The United States faces similar debt troubles to Europe's, yet its large size will spare it from spiraling into a sovereign crisis, Marc Chandler, global head of currency strategy at Brown Brothers Harriman, told CNBC on Wednesday.
"We are in the same position, but we're much bigger," he said. "And sometimes size does matter. The size of the U.S. is a big cushioning for what's happening in Europe."
"In Europe, these countries are too small given the size of their banking sector, given the size of their debt levels," he added.
Portugal, for instance, whose economy has not expanded in a decade, has turned to private sector debt to mask its economic shortcomings, he said.
Meanwhile, turmoil in Europe has overshadowed similar problems in the United States, he said, as the debt crisis spreads to Ireland, and speculation grows that Portugal and Spaincould be next to ask for aid. Ireland unveiled a four-year austerity plan this morning to recoup $20 billion, following its acceptance of a bailout of some $114 billion earlier this week.

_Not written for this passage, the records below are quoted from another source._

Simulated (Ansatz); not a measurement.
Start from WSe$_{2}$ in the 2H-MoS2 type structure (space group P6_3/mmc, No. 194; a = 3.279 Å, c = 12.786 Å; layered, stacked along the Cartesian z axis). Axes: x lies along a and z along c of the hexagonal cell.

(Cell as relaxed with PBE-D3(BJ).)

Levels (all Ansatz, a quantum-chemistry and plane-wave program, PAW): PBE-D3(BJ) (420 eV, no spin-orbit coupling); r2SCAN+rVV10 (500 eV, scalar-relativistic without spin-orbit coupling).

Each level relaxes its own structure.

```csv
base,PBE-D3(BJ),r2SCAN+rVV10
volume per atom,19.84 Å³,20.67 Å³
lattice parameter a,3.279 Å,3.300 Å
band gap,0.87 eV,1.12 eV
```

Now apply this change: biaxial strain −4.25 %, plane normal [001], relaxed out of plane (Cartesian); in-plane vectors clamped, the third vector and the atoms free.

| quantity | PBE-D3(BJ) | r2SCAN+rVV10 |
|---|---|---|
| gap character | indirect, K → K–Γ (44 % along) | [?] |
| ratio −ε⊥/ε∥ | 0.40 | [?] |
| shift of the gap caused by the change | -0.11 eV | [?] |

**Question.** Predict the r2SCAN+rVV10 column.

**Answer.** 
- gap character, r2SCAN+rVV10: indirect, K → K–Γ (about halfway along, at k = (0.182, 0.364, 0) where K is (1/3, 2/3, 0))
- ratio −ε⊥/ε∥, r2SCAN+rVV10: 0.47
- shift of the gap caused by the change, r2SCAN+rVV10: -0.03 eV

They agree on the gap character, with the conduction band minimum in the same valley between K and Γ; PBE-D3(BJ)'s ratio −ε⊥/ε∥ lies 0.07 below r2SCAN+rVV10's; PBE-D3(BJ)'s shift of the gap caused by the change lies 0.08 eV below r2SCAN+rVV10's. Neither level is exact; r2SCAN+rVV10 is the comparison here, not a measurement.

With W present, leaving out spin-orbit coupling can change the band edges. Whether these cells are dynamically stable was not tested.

"The Europeans want to consider this a liquidity crisis," said Chandler. "Banks don't have enough money; governments don't have enough money."
"But underneath that, the market is judging that this is a solvency issue," he went on to say.
Debt restructuring is the "necessary solution" to these problems, but such a move is politically unattainable at the moment, he said.
"I compare it to a pincer movement," he said. "On one side you have the need for restructuring, and on the other, you have the political reality that every time they talk about it, it spirals into a bigger crisis."